Russell Dickerson turned his May 8 show at Ascend Amphitheater in downtown Nashville into a WWE-style Russellmania set and told the crowd it was his birthday party. He said it was the biggest show he had ever played in Nashville, a clear step up from the year before at The Pinnacle.
Ascend Amphitheater on May 8
Dickerson opened the night in a red cap, white tank top, blue jeans, mustard cowboy boots and oversized Russellmania sunglasses, then leaned into the bit with, “Can you smell what 'Russellmania' is cooking?” He followed that with “Nashville,” Dickerson bellowed. “Thank y'all for coming to my birthday party. I'm going to try not to cry and I'm going to try not to get in my birthday suit.”
He built the set around songs including “Blue Tacoma,” “Love You Like I Used To” and “Happen to Me,” giving the downtown room the kind of singalong-heavy, arena-scale show that country artists usually have to leave town to mount. For a hometown headliner, the scale mattered as much as the gimmick: Dickerson framed the night as the largest Nashville date of his career.
Thomas Rhett's surprise entrance
Thomas Rhett walked out as a last-minute surprise and opened by singing “Die a Happy Man.” He then told the crowd, “I know what you're probably thinking, what the crap am I doing up here?” and added, “I lost a bet to Russell about six months ago. In the loss, he said I had to open for him tonight so this is me opening for him.”
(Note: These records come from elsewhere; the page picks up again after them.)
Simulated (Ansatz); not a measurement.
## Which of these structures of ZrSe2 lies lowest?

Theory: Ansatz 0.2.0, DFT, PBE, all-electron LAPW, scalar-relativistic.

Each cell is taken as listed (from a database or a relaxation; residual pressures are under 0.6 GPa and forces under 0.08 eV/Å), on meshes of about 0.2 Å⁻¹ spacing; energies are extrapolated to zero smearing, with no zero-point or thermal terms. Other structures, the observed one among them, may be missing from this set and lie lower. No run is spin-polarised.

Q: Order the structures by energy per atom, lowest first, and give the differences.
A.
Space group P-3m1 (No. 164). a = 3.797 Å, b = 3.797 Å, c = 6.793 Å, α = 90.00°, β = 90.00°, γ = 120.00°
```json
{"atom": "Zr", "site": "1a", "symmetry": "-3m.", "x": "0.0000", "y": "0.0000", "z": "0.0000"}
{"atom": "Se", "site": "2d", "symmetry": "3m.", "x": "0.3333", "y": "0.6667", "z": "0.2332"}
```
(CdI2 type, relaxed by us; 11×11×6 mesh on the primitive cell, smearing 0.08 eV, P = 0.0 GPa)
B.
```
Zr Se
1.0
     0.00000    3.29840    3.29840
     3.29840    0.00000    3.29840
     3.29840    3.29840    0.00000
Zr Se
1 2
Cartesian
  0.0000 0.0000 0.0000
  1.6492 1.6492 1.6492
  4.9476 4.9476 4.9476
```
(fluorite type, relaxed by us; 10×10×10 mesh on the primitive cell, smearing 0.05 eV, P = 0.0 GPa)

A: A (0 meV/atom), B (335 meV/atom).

That kind of switch-up can only work when the headliner has enough control of the room to make a guest spot feel like part of the plan. Dickerson did, and Rhett’s appearance turned a local birthday show into a public piece of Nashville theater rather than a standard tour stop.
Adrien Nunez and June 17
Adrien Nunez walked out midway through the set expecting to surprise Dickerson with a birthday song, only to have the surprise flipped back on him. Nunez said, “Today is a special day, you know it is right? This is a special man right here. He deserves a special celebration.”
Dickerson then revealed the birthday diversion and told Nunez he would make his Grand Ole Opry debut on June 17, after saying, “I remember when I got that news,” as Nunez left the stage. For the audience, that was the real payoff: the show did not just celebrate Dickerson’s birthday, it used the platform to hand another artist a career marker in front of a packed Nashville crowd.